After some pleasantries, we're rolling. I'm curious. "Did you need the 49, or are you jus' goin' up the street?"
"I needed the 49. I just missed the 66."
"Well shoot, I'm glad you made it."
This man didn't just need the 49, as it turns out, he needed it clear to the end of the line! And, would you believe it, he ended up being a Metro employee! He cleans the buses every night, and we talked shop and life for the rest of the ride. I never would've guessed, him flying out of Triangle Park like that. Today was a double shift for him, and he mentioned in a complaining tone that upon arriving home, he won't be able to get to sleep instantly.
"'Cause my kids, man, they gon' ask how my day was...."
He says it in a tone indicating he knows he shouldn't be complaining, buuuutttt....
I cut in, exclaiming, "that's 'cause they love you, man!"
He grins, relaxing.
"Yeah, dude!" I continue. "They're gonna say how was your day, they gonna ask whatchoo did, you're gonna ask what they did, they'll probably show you some stuff, and it'll all be beautiful! It's the great human condition! You know!"
The girl sitting behind us, with the wavy auburn hair, smiles as she listens.

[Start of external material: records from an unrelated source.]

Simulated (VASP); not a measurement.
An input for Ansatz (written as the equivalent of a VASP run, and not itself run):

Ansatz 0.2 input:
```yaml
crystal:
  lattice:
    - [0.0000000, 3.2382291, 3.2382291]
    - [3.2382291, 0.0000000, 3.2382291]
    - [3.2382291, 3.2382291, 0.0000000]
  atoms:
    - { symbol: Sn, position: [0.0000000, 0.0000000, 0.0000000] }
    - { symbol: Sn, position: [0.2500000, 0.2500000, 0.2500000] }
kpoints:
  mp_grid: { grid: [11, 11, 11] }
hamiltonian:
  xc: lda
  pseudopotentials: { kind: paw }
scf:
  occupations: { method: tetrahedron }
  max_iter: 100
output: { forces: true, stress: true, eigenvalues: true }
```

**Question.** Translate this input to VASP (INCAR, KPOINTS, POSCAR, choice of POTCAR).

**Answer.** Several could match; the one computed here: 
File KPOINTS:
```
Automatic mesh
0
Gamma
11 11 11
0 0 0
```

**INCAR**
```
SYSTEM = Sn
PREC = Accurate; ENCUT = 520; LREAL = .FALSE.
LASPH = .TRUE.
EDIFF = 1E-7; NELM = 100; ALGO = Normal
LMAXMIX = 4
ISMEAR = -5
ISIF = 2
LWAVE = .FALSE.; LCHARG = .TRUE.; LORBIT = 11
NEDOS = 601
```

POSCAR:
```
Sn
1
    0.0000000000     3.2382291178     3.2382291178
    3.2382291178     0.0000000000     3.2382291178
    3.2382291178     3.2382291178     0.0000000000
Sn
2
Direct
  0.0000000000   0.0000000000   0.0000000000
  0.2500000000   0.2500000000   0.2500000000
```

I won't be there, but my work will! You might see me on a 7/49 going by. This show is unique in that the art is amazingly, stunningly affordable! Information above. Stay tuned for an exciting new upcoming show at KAG as well!
They get on at inbound Campus Parkway, having just passed up a 71. "So I'm just goin' to Capitol Hill, not Downtown," I explain. We're a short 49, merely going down Broadway and eventually back to Base.
"What?" says the first man.
"That's fine, Capitol Hill perfect," says the other. "You go down Broadway, right?"
"See, Broadway," says the second fellow to his friend. "Perfect."
I hear the second man muttering. They're the only people on the bus– it's my last trip, a late-night short 49 to close out the evening. The pair strike me as first-generation African versions of the Odd Couple, or maybe Laurel & Hardy, except this time Hardy's not tall and heavy, but the short squat fellow. Just as self-serious though. Laurel in this case is the second guy, taller than in those classic films, lanky and very fit this evening, one of those folks you sense feels pretty jolly regardless of the circumstance. Hardy over here, not so much. He's muttering darkly. "Well, that 71 stops at Convention Place, which is closer. Had we known."
"Hey," Laurel pipes up. "Where you go on Broadway?"
"I go south on, I go all the way down Broadway to Jackson."
"See?" he says to Hardy. "That's perfect!"
"Excellent!" I say. "Where do you want to go?"
"On Pine, close to Broadway, but a little bit...."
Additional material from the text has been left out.